Big bucks = $Big bucks

By Glynis Crawford Smith

The Highlander

Hunters looking for the big bucks can mean big bucks of the green variety to business.

Texas ranks first or second every time a national survey is conducted. The Lone Star State's 2.71 million hunters and anglers spend $4.1 billion annually and support 65,993 jobs, according to a study reported by the Congressional Sportsman Foundation.

“There’s no question that deer hunters boost the economy in small towns such as Burnet for the several weeks they are in the area,” said Kim Winkler, executive director of the Burnet Chamber of Commerce.

“Of course, hunting supports our local businesses directly related to the manufacture and sale of hunting and outdoor products and services such as feed stores, firearms and ammunition, camping/hunting/safety equipment, private hunting leases, tour operators and taxidermists. But it also has a great impact on local accommodations, gas stations and convenience stores, as well as restaurants and other food businesses.”

Winkler doesn't overlook the impact for all those trucks with trailer loads of gear headed west.

“Whether hunting locally or just passing through, there is a definite economic stimulus when hunters come to town and we welcome and appreciate their arrival,” she said.

The sporting goods store Outfitters, 1009 US 281 in Marble Falls, stocks a little bit of everything for the sportsman from camp equipment to gun, archery and fishing supplies.

Thomas Cooper-Hicks operates Copperhead Creek Shooting Club inside Hidden Falls Adventure Park, 7030 Ranch to Market Road 1431 east of Marble Falls.

Just before any season begins, he sees an uptick in business.

“In the month prior to deer season, they come in to sight in their rifles,” he said. “They have a lot of money invested in deer hunting, they want to make sure the shot is true. We advise people on their scope mounting and shooting technique.”

“Dove season just opening,” said Cooper-Hicks. “We have sporting clays that simulate bird flight. So, prior to the season, we had hundreds of people coming out to practice. But that doesn't just mean business for us. They buy ammunition and equipment in town. They go out to eat.”

“People come here to hunt year round,” said owner Pat Pucik. “Besides white-tailed deer, people hunt birds, hog and axis deer. Our season for hunting here is year round.”

“We have a lot of deer leases in the area and a lot of them are booked by families that have been coming to the area for years,” said Pucik. “But we we hear from people hunting here for the first time and people who do day hunts as well as season hunts. They come from all over the United States to this area. Their families shop around town.”

“We have a lot of leases and a lot of bucks in Burnet County,” said Cooper-Hicks. “Other counties don't truly have that much more wildlife; it's just marketed elsewhere.”

And marketed it is, apparent in events that sprout up in the area.

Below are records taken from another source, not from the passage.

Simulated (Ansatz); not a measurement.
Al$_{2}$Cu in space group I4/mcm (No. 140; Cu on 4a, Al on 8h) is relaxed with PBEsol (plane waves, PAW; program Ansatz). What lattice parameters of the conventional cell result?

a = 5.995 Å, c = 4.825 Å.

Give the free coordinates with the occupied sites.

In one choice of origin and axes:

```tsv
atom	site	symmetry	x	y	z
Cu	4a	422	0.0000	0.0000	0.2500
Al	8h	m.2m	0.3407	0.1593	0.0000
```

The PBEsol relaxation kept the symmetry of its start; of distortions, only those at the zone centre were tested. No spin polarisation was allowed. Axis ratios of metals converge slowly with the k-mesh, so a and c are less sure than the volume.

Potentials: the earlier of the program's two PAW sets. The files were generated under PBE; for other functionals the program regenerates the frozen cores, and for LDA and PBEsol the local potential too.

In Llano County where they claim the title “Deer Hunting Capital of Texas,” hunters are invited into to Llano Chamber of Commerce Hunter Appreciation Event from 9 a.m.-1 p.m. on Nov. 4, at the visitor center at 100 Train Station Drive 325-247-5354. Businesses provide goody bags and information about everything from hunting guides to food and drink. This year the big drawing prize is a Polaris 4-seater, a Cadillac among ATV's from K&P Motor Sports in Marble Falls.

That same day is the opening of the San Saba Chamber of Commerce Hunters Welcome Weekend, 325-372-8291, with the San Saba Volunteer Fire Department Steak Dinner. It will be served from 5-8 p.m. at the firehouse, 702 East Story Street.

Further west, it is the Mason Wild Game Dinner, hosted from 6-9 p.m. on Nov. 12 by the Mason Chamber of Commerce, 325-347-5758.

More than two dozen businesses in Llano and Burnet Counties relate directly to hunting in one aspect or another of their trade, whether sporting goods and supplies, deer feed, meat processing or taxidermy.

“They buy jewelry for their spouses, artwork, new guns for themselves,” said Briley Mitchell, executive director of the Llano Chamber of Commerce. “The money adds up, and with every purchase, they pay sales tax that goes right back into the economy.”